I want to find the country names for a data frame columns with top level domains such as 'de', 'it', 'us'.. by using the iso3166 package.
There are domains in the dataset that does not exist in iso3166, therefore, Value Error got raised.
I tried to solve the value error by letting the code return Boolean values but it runs for a really long time. Will be great to know how to speed it up.
Sample data: df['country']
0 an
1 de
2 it
My code (Note the code does not raise KeyError error. My question is how to make it faster)
df['country_name'] = df['country'].apply(lambda x: countries.get(x)[0] if \
df['country'].str.find(x).any() == countries.get(x)[1].lower() else 'unknown')
df['country] is the data frame column. countries.get() is for getting country names from iso3166
df['country'].str.find(x).any() finds top level domains and countries.get(x)[1].lower()returns top level domains. If they are the same then I use countries.get(x)[0] to return the country name
Expected output
country country_name
an unknown
de Germany
it Italy
Error if I run df['country_name'] = df['country'].apply(lambda x: countries.get(x)[0]) (I renamed the dataframe so it's different from the error message)
KeyError Traceback (most recent call last)
<ipython-input-110-d51176ce2978> in <module>
----> 1 bf['country_name'] = bf['country'].apply(lambda x: countries.get(x)[0])

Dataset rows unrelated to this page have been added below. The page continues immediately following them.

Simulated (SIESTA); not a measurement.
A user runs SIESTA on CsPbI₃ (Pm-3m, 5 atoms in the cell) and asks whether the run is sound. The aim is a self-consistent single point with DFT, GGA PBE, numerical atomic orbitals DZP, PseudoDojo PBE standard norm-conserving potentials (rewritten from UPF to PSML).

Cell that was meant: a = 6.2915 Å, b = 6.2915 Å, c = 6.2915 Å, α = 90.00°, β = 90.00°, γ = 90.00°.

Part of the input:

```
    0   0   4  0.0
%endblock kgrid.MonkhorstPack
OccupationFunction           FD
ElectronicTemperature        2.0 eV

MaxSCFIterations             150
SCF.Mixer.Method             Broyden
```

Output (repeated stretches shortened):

/opt/anaconda3/lib/python3.8/site-packages/pandas/core/series.py in apply(self, func, convert_dtype, args, **kwds)
3846 else:
3847 values = self.astype(object).values
-> 3848 mapped = lib.map_infer(values, f, convert=convert_dtype)
3849
3850 if len(mapped) and isinstance(mapped[0], Series):
pandas/_libs/lib.pyx in pandas._libs.lib.map_infer()
<ipython-input-110-d51176ce2978> in <lambda>(x)
----> 1 bf['country_name'] = bf['country'].apply(lambda x: countries.get(x)[0])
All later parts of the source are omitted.